Giving Receivable Feedback

Have you ever received feedback that felt hyper-critical or invasive? I don’t like getting feedback like that, and I don’t like giving it. Recently, a friend gave me some really good advice on how to give receivable feedback. I’ve used it a couple times, and it has worked really well. I took his advice and broke it down to these steps:

– Breath

– State your purpose – “I want to give you some feedback”

– Describe the behavior you see – “I notice that in this situation, you…”

– Explain the affect of the behavior – “When you do that, this is what I see happen…”

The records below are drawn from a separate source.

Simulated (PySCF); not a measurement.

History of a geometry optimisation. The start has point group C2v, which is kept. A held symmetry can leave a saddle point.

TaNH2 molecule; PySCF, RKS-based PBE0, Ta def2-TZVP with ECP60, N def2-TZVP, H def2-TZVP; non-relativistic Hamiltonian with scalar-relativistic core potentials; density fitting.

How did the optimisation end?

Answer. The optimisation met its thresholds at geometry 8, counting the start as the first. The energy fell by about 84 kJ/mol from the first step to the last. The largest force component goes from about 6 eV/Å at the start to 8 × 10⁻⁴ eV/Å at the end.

– Give the feedback – Paint a picture of the modified behavior and it’s potential impact

I’ve got a good example to illustrate. I take the bus a couple times a week from my home to the office. It’s a 17-mile drive down a very curvy canyon. I like to read on the bus. Some drivers are very smooth drivers, go a respectable speed, and handle the curves well. With these drivers, you feel safe and you can read without getting sick.

A few weeks ago, I had a driver who sped up at every straight-away (no matter how short), hit the brakes in every curve, and all-in-all drove too fast. It felt unsafe and I couldn’t read a few pages without getting nauseous from all the lurching around. I also noticed that when we got to a stop mid-way down the canyon, we stayed there for a couple minutes. I guessed that this was because he drove so fast down the first half of the canyon and couldn’t leave the stop ahead of schedule. I had him twice in two weeks and I decided on the second ride to give him feedback.

I used my friend’s approach. At the end of the line, where I get off, I waited until everyone was off the bus, so I could talk to him alone. I took a deep breath and imagined what it would be like to receive the feedback I was about to give. I think this made me more receptive and receivable. I said, “I have some feedback for you”. He didn’t say anything, but he seemed available for more. I then said, “I noticed that coming down the canyon, you speed up on all the straight-aways and brake on all the curves. It makes for an uncomfortable ride and feels unsafe. I also noticed that at the Magnolia stop, we wait there for 2-3 minutes.”

I paused, and he said “that’s because we always get to the stop ahead of schedule and I need to wait to leave there.”

I said, “I wondered that. You know, if you drove slower down the canyon, you could give folks a more comfortable ride, it would feel more safe, and you wouldn’t have to wait at the Magnolia stop.”

He replied with, “thanks for the feedback.”

I thought it went pretty well, but wasn’t sure if he was going to take my advice or not. I have had him as a driver twice since then. And both times he drove very safely all the way down the canyon and did not take an extended stop halfway down. And I got to read the whole way.

If you have experience giving/receiving feedback that you’d like to share, please do. I’d like to hear other suggestions and/or comments.

3 thoughts on “Giving Receivable Feedback

  1. The other day at work, I wanted to tell my friend that her hairdo wasn’t becoming. I started out with, “I’m a good-enough friend to give you some constructive criticism on your hair, yes?” She agreed and I told her, “You’re too pretty to put the front of your hair in that style; it’s not flattering.” She said, “Really? Thanks for telling me.” took the style out, and hasn’t worn it since. I know she’s very conscious of her appearance, she knows I care about her, so it worked.

    • The next ride that I was on that he drove, I made a point to thank him for the excellent drive that morning. Saying exactly that – “thank you for the excellent drive.” It was not explicitly “thank you for hearing my feedback”, but I believe the appreciation is known.